Thursday, December 21, 2006

IT TAKES A VILLAGE


"Maybe Hillary Clinton was right," our daughter Jennifer said as I cuddled her baby boy, her two-year-old daughter playing nearby with cousins. "It takes a village. We need each other. Why can't we all live in the same town? And in the same neighborhood?"

Living in San Juan, Puerto Rico, Jennifer makes twice-a-year-trips to see us instead of the three or more she made before her children were born. And though we try to make yearly trips down there, we all wish we could see each other more often.

But we cope via daily phone calls and emails and pictures in emails. Many of our phone conversations are about the Lord and what she's reading in the Bible or vice versa.

How refreshing!

I'm thankful for the spiritual heritage our family has. I'm thankful that our village has the touch of God upon it. I'm thankful we can call on the Lord anytime we need to, that He's always there, listening and caring.
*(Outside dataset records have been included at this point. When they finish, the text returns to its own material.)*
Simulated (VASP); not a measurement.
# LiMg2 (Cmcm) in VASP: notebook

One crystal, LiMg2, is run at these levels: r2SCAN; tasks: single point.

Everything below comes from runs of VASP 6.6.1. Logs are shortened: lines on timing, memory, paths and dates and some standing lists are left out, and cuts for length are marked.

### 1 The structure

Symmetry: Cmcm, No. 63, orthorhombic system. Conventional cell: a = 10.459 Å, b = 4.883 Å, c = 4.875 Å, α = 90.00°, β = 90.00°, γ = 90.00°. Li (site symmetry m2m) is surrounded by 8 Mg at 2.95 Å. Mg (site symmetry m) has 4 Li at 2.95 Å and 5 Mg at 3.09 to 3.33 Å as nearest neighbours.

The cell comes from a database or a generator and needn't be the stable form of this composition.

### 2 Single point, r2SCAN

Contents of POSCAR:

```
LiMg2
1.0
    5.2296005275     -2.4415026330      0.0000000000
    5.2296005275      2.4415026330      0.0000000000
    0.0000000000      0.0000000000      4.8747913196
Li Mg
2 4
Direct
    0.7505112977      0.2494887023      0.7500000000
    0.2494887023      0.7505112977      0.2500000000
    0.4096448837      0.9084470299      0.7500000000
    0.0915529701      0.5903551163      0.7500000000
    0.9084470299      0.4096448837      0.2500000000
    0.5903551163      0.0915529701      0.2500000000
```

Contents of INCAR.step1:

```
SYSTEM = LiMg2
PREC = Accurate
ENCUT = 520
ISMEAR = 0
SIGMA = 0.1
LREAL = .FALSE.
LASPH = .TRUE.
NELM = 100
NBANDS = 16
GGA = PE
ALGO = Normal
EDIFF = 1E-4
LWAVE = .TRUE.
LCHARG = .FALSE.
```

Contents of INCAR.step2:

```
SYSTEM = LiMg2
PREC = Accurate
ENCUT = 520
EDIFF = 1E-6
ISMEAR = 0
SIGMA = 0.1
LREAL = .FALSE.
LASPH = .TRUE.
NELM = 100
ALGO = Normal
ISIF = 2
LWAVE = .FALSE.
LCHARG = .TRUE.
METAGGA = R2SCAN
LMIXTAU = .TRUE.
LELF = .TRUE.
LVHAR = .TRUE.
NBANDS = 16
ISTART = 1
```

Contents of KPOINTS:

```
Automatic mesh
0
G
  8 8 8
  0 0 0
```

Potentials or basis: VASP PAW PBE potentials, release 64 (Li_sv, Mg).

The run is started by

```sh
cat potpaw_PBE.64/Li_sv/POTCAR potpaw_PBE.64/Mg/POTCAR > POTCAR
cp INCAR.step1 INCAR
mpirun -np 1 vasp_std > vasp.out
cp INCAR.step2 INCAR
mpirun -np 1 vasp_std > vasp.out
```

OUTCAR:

Monday night, we were all in the family room, and after an unpleasant phone call between the the first-grader and his father, he began crying about his family situation. A divorce has forced him to have two homes where he's shuttled back and forth, and he was crying about his loneliness "over there." I thought his little heart would burst, and I thought my heart would burst. I tried talking with him and comforting him, to no avail. The tears flowed down his cheeks like the gully-washers we have here in Florida.

Pray with him, the Lord seemed to whisper to me. Have him kneel and call out to Me. Tell him about The Comforter.

And so we knelt in front of the ottoman, and a holy hush fell across the room, and I did what I felt God was telling me to do. I told him that the Lord was with him wherever he went, that when he felt lonely, the Holy Spirit would be there to comfort him. I told him when he was at his other home and felt all alone, he should just speak to God as if He was right there in the same room with him--because He was, that God was everywhere. I told him God cared about him and loved him and would make him feel better.

On and on I talked, giving him words of comfort and cheer and life then praying with and for him.

Soon, the tears dried up, and he had a smile, and my heart was lifted too.

Yes, Hillary Clinton was right. It does take a village. A godly one.

2 Comments:

At 11:25 AM, Blogger Patricia W. said...

Yes, it certainly does. My life is much easier when the grandparents are in town, sharing in the care of my sons. And I certainly miss being there for my nieces and nephews.

On another note, as much as I love Hilary, I hate that she gets credit for this saying. It actually stems from an African proverb and has been repeated in the African-American community long before Hiliary made it part of universal vernacular. You probably already know that but not all of your readers may be aware.

 
At 10:20 PM, Blogger Kristy Dykes said...

Thanks for that reminder, Patricia. Yes, you're right. It's an African proverb. And it's so true. What a blessing when children have family and extended family to rely on and draw strength from.